I experienced this once. When I played roller derby I fell and tweaked my sacrum. I went in for an X-ray, without disclosing my education (Paleoanthropologist, I know all thing bones) I asked to see my X-ray. She showed the x-ray and said, “Oh this is your lumbar vertebrae.” She was pointing at my sacrum and tailbone. (Sorry sometimes I get excited and start spitting out anatomical terms.) I was so disappointed. I thought to myself, “Oh you poor girl, you didn’t pay attention in anatomy class.”

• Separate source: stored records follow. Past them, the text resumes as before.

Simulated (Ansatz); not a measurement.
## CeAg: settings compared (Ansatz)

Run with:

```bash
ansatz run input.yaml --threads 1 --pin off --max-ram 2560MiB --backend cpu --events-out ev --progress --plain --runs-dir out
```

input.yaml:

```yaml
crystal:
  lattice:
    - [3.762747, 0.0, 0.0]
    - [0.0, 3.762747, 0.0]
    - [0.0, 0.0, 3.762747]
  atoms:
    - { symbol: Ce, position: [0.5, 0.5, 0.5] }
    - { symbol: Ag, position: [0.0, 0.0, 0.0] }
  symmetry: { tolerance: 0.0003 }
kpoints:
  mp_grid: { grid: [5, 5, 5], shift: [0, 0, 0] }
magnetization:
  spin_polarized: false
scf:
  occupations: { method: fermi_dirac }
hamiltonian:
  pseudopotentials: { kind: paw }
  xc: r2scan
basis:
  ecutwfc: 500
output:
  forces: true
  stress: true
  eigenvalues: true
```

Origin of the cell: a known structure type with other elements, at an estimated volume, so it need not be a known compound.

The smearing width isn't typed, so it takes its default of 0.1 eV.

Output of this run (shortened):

2. Learn the material, don’t memorize it

Comprehensive tests determine who learned the material and who memorized enough the day before to take the exam. If you’re paying all this money to go to college you might as well come out knowing a little bit about everything. My Freshman Seminar course has a little bit of comprehension on every exam leading up to their final. This course is called Apocalypse Survival, if they can’t survive or know how to survive at the end of this course I don’t think they deserve to pass. I know I sound like a hard ass but, I love this group of kids and have complete faith in them. If the entire class failed every exam leading up to the final then that means I DIDN’T DO MY JOB of teaching them. Not all professors care and I know this, it’s sad. I want my students to learn and succeed – they know this so I hope they try harder to learn the material.

Moral of the story, if you learn the information you will be able to apply it and truly understand it. If you memorize it you will forget it the next day. No real learning took place.



3. Written exams allow students to explain concepts in their own words

If a student can explain a theory or concept in their own words, guess what? They actually LEARNED the material! They synthesized it and now they can apply it in life. Sometimes a student explains an answer that makes you go, “Wow they’re right!” I really like seeing different perspectives. The world isn’t black and white. When we close our minds to concepts WE stop learning. Your students are future colleagues in your field, there’s no reason to believe you can’t learn anything from them because they don’t hold a magical PhD. Knowledge comes in all forms. Stop inhibiting learning because your student’s ideology doesn’t match yours. If they can explain the concept in their own words there’s no reason to tell them they’re wrong because they didn’t regurgitate your wording.



4. You don’t need to teach the test

You don’t have to teach to the test because the test covers EVERYTHING you did all semester! I know this one is more challenging. Classes are now required to have a pass-rate for tenure and promotion, which in theory was there to help good professors excel and bad ones leave. This now involves the professors teaching exactly what’s on the exams to get all of the students to pass even if they didn’t learn anything. It’s disheartening. If you give a comprehensive final, not everyone will pass. You have to be prepared for that and probably be part of an institution that doesn’t twist your arm to pass the undeserving. Professors can go at their own speed, making sure learning occurs, and applying the big-picture of the entire class. This is so much better than the multiple choice Scantrons. It’s more personal and allows the students to learn form the master in the field.



I know the list above is extremely challenging to do in a class of 50, 100, or 500 students. Sometimes the Scantron or computer exam is the only way you are able to get exams graded and assess the student body. The comprehensive written final exam is not for everyone. Some people don’t want to read 4-5 pages per student at the end of the semester. I just feel I get a better read on my students and using this method I can tell if they actually learned something.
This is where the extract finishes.